Artwork by Aurelia Sullivan
Readings: Exodus 33:12-23, Secrets of Heaven #10579:9
So, I need to be completely honest with you this week. I’m feeling conflicted about this text. I’m owning it, it’s my own stuff. Because, I’d always remembered this text out of context, just the final section about seeing God’s glory, about Moses being put in a cleft of the rock and seeing God’s back as God passes by. And I had always interpreted in kind warm, safe, protective way, like when for a little child the whole world is just their parent’s legs and their face is so far away, and that it was more about Moses safety than anything else.
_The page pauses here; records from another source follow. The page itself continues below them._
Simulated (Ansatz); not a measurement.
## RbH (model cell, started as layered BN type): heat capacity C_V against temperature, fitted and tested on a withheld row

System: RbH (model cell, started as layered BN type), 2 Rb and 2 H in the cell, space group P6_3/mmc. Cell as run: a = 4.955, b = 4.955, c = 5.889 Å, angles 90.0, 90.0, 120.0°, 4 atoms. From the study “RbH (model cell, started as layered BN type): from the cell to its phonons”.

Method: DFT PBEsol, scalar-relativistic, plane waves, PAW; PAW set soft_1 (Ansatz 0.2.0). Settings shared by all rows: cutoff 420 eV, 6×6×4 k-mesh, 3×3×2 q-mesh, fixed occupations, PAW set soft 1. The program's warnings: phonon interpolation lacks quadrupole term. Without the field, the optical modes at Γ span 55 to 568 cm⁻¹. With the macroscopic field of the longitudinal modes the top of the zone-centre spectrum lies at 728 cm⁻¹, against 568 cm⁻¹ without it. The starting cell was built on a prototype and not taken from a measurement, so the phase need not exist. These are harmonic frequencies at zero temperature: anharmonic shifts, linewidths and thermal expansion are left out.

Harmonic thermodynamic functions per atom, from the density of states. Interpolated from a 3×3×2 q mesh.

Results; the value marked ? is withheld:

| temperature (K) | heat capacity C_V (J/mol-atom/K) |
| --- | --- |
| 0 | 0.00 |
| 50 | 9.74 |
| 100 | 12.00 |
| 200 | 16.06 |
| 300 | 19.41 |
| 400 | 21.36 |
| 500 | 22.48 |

But, it takes on a different cast when seen in the context of the whole story. It seems a little more withholding, a bit more about God enacting a boundary, and that’s different than I remembered. So, we find ourselves in chapter 33 today, very close to where we left off last week. The children of Israel had made and worshiped the golden calf. Moses then comes down from the mountain enraged, and throws down the tablets on which the ten commandments were written and they break into pieces, a heartbreaking picture of a covenant in shambles. There are excuses made and punishments enacted. When Moses returns to the Lord, the Lord says that Moses and the Israelites are to continue the journey but that God will send an angel as God’s proxy to lead them. This feels like a blow, and the people mourn God’s actual presence with them. They are now starting to truly understand how they have damaged the covenant.
So Moses once again tries to advocate for the children of Israel. He petitions God with an insistence that God’s presence remain with the people, and God eventually acquiesces. But Moses goes even further, and desires to see God’s glory. He is intent that things should return to as they were before the golden calf. God even agrees to this and says: I will cause all my goodness to pass in front of you and I will proclaim my name, the Lord, in your presence. This is in a sense, a complete reset, recalling the other time, the first time, that the Lord proclaimed God’s name, I AM, in Moses’ presence, all the way back at the burning bush. But, God also adds this final word: “But you cannot see my face, for no one may see me and live.”
Turning now to our Swedenborgian interpretation, we are brought, as always, to a recognition that these interactions are a picture of our own internal processes. Swedenborg speaks of a rock being our faith, and a cleft in that rock being our experience of obscurity. That God’s face represents Divine Truth, but in those obscure and uncertain times when we are focused on external things, when we are unwilling to ground ourselves in the practice of goodness and love, when we are unwilling to open ourselves up to the divine goodness constantly flowing into us from God, wherever we cannot assist Divine Goodness to rise up to meet Divine Truth, this is when we cannot see God’s face, because God’s essential nature will always be Divine Truth given soul and life by Divine Good. (1) And if we can’t connect with that, we can’t see it.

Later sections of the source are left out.